This post was originally published on the Acumen Fund Blog by Rachel Brooks, Marketing and Communications Director at Juhudi Kilimo.

One of our greatest challenges at Juhudi Kilimo is sheer distance. Our field offices serve wide regions. Instead of requiring each client to come to us, our loan officers travel for hours a day to reach clients at their group meetings and farms. Loan officers generally wear through a pair of shoes every two to three months going by matatu (bus) to boda boda (motorbike) and then by foot down a dirt road to make their way to clients in very rural areas. Juhudi loan group Treasurers likewise make a long monthly trek into town to deposit their group’s repayments and miss hours of time better spent on their businesses.
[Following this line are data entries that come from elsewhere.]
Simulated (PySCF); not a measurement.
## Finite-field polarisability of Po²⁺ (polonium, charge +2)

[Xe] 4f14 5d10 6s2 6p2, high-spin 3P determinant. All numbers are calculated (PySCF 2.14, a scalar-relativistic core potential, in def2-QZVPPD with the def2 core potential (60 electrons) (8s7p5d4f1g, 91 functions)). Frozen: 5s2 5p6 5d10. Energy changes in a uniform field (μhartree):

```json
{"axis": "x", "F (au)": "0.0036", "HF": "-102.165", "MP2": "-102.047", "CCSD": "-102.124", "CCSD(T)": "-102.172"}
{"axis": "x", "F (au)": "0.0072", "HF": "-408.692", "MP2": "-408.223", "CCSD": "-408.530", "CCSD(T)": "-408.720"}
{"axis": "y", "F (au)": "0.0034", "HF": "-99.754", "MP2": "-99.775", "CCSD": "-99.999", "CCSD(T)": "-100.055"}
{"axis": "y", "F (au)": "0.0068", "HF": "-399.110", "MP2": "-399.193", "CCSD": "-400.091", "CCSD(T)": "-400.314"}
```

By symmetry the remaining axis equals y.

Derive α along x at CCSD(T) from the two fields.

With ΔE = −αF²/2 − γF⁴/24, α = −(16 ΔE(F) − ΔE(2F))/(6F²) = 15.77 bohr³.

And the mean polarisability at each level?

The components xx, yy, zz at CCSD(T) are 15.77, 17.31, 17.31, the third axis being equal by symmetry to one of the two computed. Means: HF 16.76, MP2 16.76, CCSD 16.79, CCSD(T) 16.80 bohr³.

Despite these challenges, we’ve been lucky to attract extraordinary talent from around the world to come to Kenya and help us improve the delivery of financial services to our customers. Two of the projects we’re currently working on are innovative mobile solutions that are helping us overcome the challenges of distance in the areas where we work.


Simple MFI

Most microfinance loan officers maintain everything on paper, with a handwritten ledger. When it’s time to attend a meeting, the officer will go through the financial records of up to 30 clients to sum up their savings and calculate loan payments. Officers end up doing all of this paperwork by hand, even though the head office often has all of this information in a database. A typical loan officer attends 40 or more group meetings a month so this work really adds up.

Microfinance Loan Officer Nathan Ng’etich and Regional Manager Fred Koskei show a client (center) her “digital passbook” via SimpleMFI on the IDEOS phone alongside her paper Juhudi passbook in Litein in Western Kenya.

Kevin Gibbs, a developer on sabbatical from Google who has spent the last few months volunteering at Juhudi, observed these processes after spending time in our field offices and created Simple MFI. This open source Android application holds all of the client information that a loan officer needs. Each day, it synchronizes automatically over the Internet with the database. It runs on any Android phone, but has been particularly designed to run well on a sub-$100 IDEOS phone. To save costs, the app can work completely offline, running off a database on the phone’s local storage, so that no connectivity is needed to look up a client’s balance or a group’s repayment schedule. Ultimately, this will make it possible for a loan officer to no longer need to record anything on paper. The long-term goal is to make a loan officer’s job easier so they can focus on what really matters: working with clients.

M-PESA

Juhudi Kilimo is also beginning to offer mobile payments using Safaricom’s M-PESA platform. M-PESA is the most widely used and accessible payment platform in Kenya, with over 14 million users, and 28,000 agent locations across Kenya. This makes it larger than all the commercial banks and money transfer agents combined.

Thanks to Acumen Fund’s ongoing relationship with McKinsey & Company, Ghalib Hafiz has joined Juhudi as a volunteer after working with McKinsey to help us make some critical improvements to our operations in the coming months, including mobile payments. M-PESA will have a tremendous direct impact, reducing transportation costs and making payments truly convenient. Currently, clients must use Juhudi’s established banking channels in a major town. This often requires that the treasurer travel between two and four hours to make the group’s payments. For many of Juhudi’s clients, the savings in transportation costs alone will offset M-PESA’s small fees. Juhudi has also integrated with Safaricom’s database so that any payments made through M-PESA feed directly and seemlessly into Juhudi’s systems—and then to our loan officers via Simple MFI.